Snyder, others recognized by school board
by DELANEY WALKER, Banner Staff Writer
Apr 02, 2013 | 1000 views | 0 0 comments | 2 2 recommendations | email to a friend | print
CLEVELAND BOARD OF EDUCATION members shook hands and congratulated the National Merit Scholar semifinalist, Derek Snyder (right center) and additional commended scholars, Carolyn Cao and Grant Currin, at Monday night’s meeting. Banner photo, DELANEY WALKER
CLEVELAND BOARD OF EDUCATION members shook hands and congratulated the National Merit Scholar semifinalist, Derek Snyder (right center) and additional commended scholars, Carolyn Cao and Grant Currin, at Monday night’s meeting. Banner photo, DELANEY WALKER
slideshow
Cleveland High Principal Autumn O’Bryan recognized Derek Snyder as a National Merit Scholar semifinalist at Monday night’s Cleveland Board of Education meeting.

“Derek was a national merit finalist, along with 1 1/2 million other juniors [and seniors] in more than 22,000 high schools,” O’Bryan said. “He became one out of approximately 16,000 semifinalists.”

According to O’Bryan, Snyder submitted a detailed resume, with details of his academic and extracurricular efforts. Snyder now qualifies for a National Merit Scholarship as one of 15,000 finalists.

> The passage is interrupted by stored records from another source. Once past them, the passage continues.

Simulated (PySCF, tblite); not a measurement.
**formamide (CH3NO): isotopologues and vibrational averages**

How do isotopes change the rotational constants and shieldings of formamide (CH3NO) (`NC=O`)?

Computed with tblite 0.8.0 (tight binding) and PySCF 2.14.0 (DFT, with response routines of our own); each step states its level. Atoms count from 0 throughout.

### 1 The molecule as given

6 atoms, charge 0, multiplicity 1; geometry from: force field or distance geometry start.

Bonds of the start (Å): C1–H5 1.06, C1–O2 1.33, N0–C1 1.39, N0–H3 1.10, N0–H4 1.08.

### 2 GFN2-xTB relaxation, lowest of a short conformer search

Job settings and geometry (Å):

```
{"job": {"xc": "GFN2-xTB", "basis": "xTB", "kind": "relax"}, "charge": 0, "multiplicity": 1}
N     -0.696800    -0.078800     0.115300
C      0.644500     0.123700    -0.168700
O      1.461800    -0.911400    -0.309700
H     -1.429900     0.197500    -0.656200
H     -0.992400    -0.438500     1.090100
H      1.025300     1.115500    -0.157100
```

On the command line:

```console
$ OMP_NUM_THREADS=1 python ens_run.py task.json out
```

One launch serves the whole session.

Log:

Additional CHS students recognized included Grant Currin and Caroyln Cao. Both have been announced as Commended Students in the 2013 National Merit Scholarship Program. Currin and Cao make up two of 34,000 students recognized by the program for their exceptional academic promise.

Martin Ringstaff, director of city schools, announced Kelly Kiser, Blythe-Bower Elementary principal, was named Southeast Principal of the Year. He said Kiser is now in the running for Tennessee’s Principal of the Year.

“He will join 17 others from across the state. We wish him the best on that. He well deserves that,” Ringstaff said.

Four students from CHS attended this year’s Student Congress on Policies in Education.

Patty Pucket, CHS teacher, said the annual conference allows students to experience school board situations.

Discussion this year focused on corporal punishment, mandatory community service, longer school days and Saturday school for failing students.

Grant Currin, Nick Melton, Meredith Markiewicz and Lauren Rutledge agreed the conference was enlightening.

“It is a lot different to be on [your] side of the table. I think [we] gain a real appreciation for what the board does,” Currin said.

Melton added the conference was an excellent experience.

Markiewicz thanked board members for sending them again.

“It shocked me how much you have to research a topic and debate all sides [before making a decision],” Markiewicz said.

She said it was more difficult than just standing before the board and sharing her opinion.

Rutledge said it was interesting to see students acting more like adults in presenting information and taking sides on relevant school issues.

Students researched for months prior to the conference.

Principal Randall Stephens and Sheila Webb received approval from the school board for an outdoor classroom and garden at Stuart Elementary.

Webb said a 12-by-12-foot pavillion would be constructed in the existing butterfly garden at Stuart. The pavillion will be concrete based with a wood-shingled roof. According to Webb, the Magnolia Garden Club has committed a year to clean and maintain the garden.

Stephens and Webb agreed the Parent-Teacher-Organization at Stuart has promised up to $2,000 for the project. PTO members will also be involved in the construction of the pavillion. Hal Taylor, maintenance and transportation director, has given a cursory initial site evaluation.

Board members approved the project.

Stephens also recognized Jane Littlejohn and Pam Silver as Stuart’s employees of the month.